The Associated Press, October 12, 2004
NORTH CANTON, Ohio - Mounting legal costs over its electronic voting equipment have forced automated teller machine maker Diebold Inc. to slash its third-quarter earnings forecast.
Diebold said in a news release Monday that its legal woes in California would reduce profit by 5 cents a share.
Executives expect the company to earn about 67 cents a share, down from its earlier forecast of 70 cents to 74 cents. The company said it also expects lower fourth-quarter and full-year earnings.

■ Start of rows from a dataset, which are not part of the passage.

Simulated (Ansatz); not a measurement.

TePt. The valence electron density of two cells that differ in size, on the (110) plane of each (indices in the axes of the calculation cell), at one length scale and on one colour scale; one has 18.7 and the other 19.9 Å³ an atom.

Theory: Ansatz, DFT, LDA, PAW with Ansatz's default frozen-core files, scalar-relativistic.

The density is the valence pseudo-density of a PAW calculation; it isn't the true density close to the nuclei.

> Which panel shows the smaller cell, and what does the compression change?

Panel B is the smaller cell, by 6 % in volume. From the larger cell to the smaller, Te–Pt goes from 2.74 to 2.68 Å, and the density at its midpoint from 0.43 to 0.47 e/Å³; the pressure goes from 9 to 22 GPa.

In September, California Attorney General Bill Lockyer joined a lawsuit alleging that Diebold sold the state shoddy hardware and software, exposing elections to hackers and software bugs. The case was originally filed late last year by a computer programmer and a voting rights advocate, who claimed that California elections officials spent at least $19 million on equipment that had critical hardware and software problems.
California's Alameda County also joined the false claims case, which could require Diebold to pay triple damages. Faulty equipment in the March primary forced at least 6,000 of 316,000 voters in the county east of San Francisco to use backup paper ballots instead of the paperless voting terminals.
Earlier this month, a federal judge in San Jose, Calif., ruled that Diebold knowingly misrepresented its claims when it sent threatening letters to Internet providers who posted the company's internal documents online.
The ruling by U.S. District Judge Jeremy Fogel was a symbolic defeat for Diebold and a major victory for electronic voting critics and free speech advocates, who sued Diebold for more than $5 million in damages and attorneys' fees. Fogel will determine the amount of damages to be awarded at a later time.